Are the folks who live there taking care of themselves or not?
How many towers were down and how many has the phone company gotten back up so far?
How does their repair rate compare to Texas after the last hurricane??
A known spying organization is deploying balloons to help the Puerto Ricans communicate in their time of need. This need is genuine and I'm sure everyone is grateful for the assistance. Therefore this sounds very nice and a good thing to do for any organization. But in light of what Google does with its services (email accounts, blog hosting, phone call proxy/rerouting, etc.) and the article's lack of describing any restrictions on this generous service, I wonder what else will the organization do with the data they get access to via this service? Are there conditions put on Alphabet to make sure this doesn't double as taking advantage of the needy?
Digital Citizen
Thas fanastic.
In a typical emergency, power will not be restored for atleast a week. During that time phone batteries will die out. We need technology to keep phone alive during that golden (rather critical) period to save lives, contact people, help supply management by/for victims of diaster on large scale. What good is the innovation in latest pixel or powerbank.
While not a bad idea, fact is this project failed miserably when it was tested in Brazil.

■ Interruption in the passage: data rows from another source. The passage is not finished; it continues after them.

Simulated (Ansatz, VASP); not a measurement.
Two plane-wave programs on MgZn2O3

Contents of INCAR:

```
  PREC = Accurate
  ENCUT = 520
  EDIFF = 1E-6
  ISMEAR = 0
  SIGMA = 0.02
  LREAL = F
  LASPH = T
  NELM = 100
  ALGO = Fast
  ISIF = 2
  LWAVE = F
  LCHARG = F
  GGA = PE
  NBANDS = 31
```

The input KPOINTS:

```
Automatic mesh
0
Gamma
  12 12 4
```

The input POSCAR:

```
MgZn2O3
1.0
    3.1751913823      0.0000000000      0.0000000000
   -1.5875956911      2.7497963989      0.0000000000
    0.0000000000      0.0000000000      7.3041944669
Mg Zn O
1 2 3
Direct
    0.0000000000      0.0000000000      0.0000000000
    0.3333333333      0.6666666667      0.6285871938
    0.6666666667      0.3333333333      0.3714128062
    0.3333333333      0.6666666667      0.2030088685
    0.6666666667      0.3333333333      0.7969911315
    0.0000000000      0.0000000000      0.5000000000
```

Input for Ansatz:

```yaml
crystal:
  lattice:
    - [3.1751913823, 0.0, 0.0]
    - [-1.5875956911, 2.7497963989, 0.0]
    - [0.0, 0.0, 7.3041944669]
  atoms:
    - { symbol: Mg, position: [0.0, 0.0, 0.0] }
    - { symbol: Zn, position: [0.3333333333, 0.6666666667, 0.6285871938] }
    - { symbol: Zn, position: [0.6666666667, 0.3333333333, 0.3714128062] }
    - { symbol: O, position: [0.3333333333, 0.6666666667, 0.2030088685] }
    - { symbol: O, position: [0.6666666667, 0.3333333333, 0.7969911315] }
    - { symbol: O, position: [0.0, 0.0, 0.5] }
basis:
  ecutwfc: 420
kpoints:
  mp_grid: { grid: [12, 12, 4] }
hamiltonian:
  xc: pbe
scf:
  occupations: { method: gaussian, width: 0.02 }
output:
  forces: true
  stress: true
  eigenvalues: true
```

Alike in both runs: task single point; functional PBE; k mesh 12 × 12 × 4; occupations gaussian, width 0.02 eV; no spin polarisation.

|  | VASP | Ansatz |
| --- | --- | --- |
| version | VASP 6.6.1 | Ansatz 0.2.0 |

So Google is just looking for a workaround regulations to try it again.
The plan as described appears to assume the balloons will stay in nearly same lat and long once launched or at least with in line of sight of PR. To find out of this is true or not for Puerto Rico, have a look at earth.net.org specifically over PR at 70 mbar pressure which corresponds roughly to the proposed height of these balloons. https://earth.nullschool.net/#... In fact the wind speed at that height is about 20 km/hr. So in 24 hours the balloons will travel about 500 km which is beyond line of site from where they were the day before. Also PR is about 50 x 150 km. The only way to impose some choice about where the balloon goes is by changing the amount of gas in the envelope to cause the balloon to rise or fall to altitudes where the wind velocity is different. Using earth.nullschool.net to see the winds velocities over PR for different heights, this approach doesn't look promising.
Each balloon will, one presumes, be anchored and communicated with by a long cable, right?
What's to keep all those military and news helicopters and aircraft from running into the cables? They can be quite hard to see, don't you know?
Big orange balls anchored every 50 feet vertically? Good luck with that.